Designing a digital twin of Newcastle Central Station to understand reluctance around rail travel
In 2019, we collaborated with Northern Rail to create a working proof-of-concept for an explorable 'Digital Twin' of Newcastle Central Station. Through facilitating research with our VOICE® members, we helped Northern Rail to identify and explore why older adults may be reluctant to engage with the rail network.
Background
While active travel is one of the most effective methods for individuals to be happier, healthier, and more connected throughout their life, levels of activity generally decrease as people get older. Despite the availability of public transport, one third of older adults report unmet travel needs in relation to pursuing leisure activities or visiting friends and family. Barriers to travel have been listed as personal safety concerns, fears around declining health and/or disability, the lack of an active travel habit, and the prevalence of car culture in the UK. We wanted to investigate these barriers specifically in relation to rail travel, in collaboration with Northern Rail.

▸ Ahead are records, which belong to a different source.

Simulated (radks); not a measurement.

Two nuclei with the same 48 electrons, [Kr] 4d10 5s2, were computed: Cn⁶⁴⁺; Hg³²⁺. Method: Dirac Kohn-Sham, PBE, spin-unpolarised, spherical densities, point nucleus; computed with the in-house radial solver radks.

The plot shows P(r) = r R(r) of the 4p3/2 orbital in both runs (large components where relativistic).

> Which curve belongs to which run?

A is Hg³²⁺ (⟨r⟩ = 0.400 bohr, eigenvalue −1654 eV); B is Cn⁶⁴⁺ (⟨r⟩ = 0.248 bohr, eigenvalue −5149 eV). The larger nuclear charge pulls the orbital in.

The objective of the project was to create a working proof-of-concept for an explorable ‘Digital Twin’ railway station – in this case: Newcastle Central Station. The aim of the Digital Twin was to engage with a demographic who were currently reluctant to engage with the rail network and to identify and explore the reasons for this reluctance. Through our VOICE® network, we identified a number of people within this demographic who became the project group for the research.
Our approach
- What are the barriers to older adults engaging with travel?
- What can we do to help older people overcome these barriers?
During our initial research, we engaged a panel of active citizens – our VOICE® members – who helped us to understand several of the key tensions at play, a major one being an ‘unfamiliarity’ with the station itself. This unfamiliarity led to decreased confidence, increased anxiety and, therefore, a reluctance to engage.
We’re the generation that’s got the money to travel, maybe we haven’t got the confidence. So this will give us it.
Through a series of workshops, we identified that creating a ‘Digital Twin’ of the environment they were planning to engage with could help to alleviate this tension, and enable as realistic an experience as possible.
Together with Northern Rail and TIGERX (a CGI animation studio), we co-designed and co-developed a highly detailed, virtual version of Newcastle Central Station, along with an easy to understand ‘User Interface’ to allow free-roaming or structured way-finding; all of which could be experienced in a full audio-visual Virtual Reality environment.
By engaging directly with a cross-section of the demographic in a further four separate workshops, Northern Rail were able to ascertain highly detailed and specific insights. The latter two workshops included hands-on use of the system in which all members of the workshop directly engaged.
The project
The innovation in the project lay in the use of CGI and animation to improve the experience of existing railway customers, and in allowing those who didn’t engage to navigate prior to their journey, thereby increasing their social mobility.
This project involved engaging with a wide range of people and harnessing the knowledge, insights, experience, and ideas of the public to help build an evidence base. This methodology provided invaluable insights from those who did not currently use or perhaps actively avoided the station, which was an innovative way to ensure that unmet needs were met.
One VOICE® member on the Digital Twin demonstrator:
This would change my life!
This project was also novel in that it used stereotypically ‘youthful’ technology, computer games, to enhance the lives of those across the life course.
You can watch a sample of the interface we developed with Northern Rail and TigerX here.
The outcomes
Through this project, Northern Rail encouraged a demographic, via the research group, to feel more confident to use Newcastle Central Station, thereby increasing the accessibility of the station.
Other highlights included:
- The workshops retained 100% returning members, all of which engaged with and fed directly into the development of the tool
- A final showcase workshop to use the Digital Twin tool, in which every member had at least once direct hands-on experience with the tool, with unanimously positive feedback
- 100% positive feedback that all members of the user group felt inspired and empowered to use the ‘real’ station
- Confirmation that, as a direct result of this experience, some members felt empowered to use Newcastle Central Station
This is a modern solution to a typical railway question regarding how to pre-navigate complex surroundings (which railway stations uniquely are), for people in general (think VR Google Maps for railway stations) but more importantly for those people who feel anxious undertaking new journeys in environments they haven’t experienced before.
This project has the potential to initiate an entirely new 3D-based virtual way-finding platform that could become the go-to application for the general public wishing to explore large scale transportation hub buildings prior to visiting.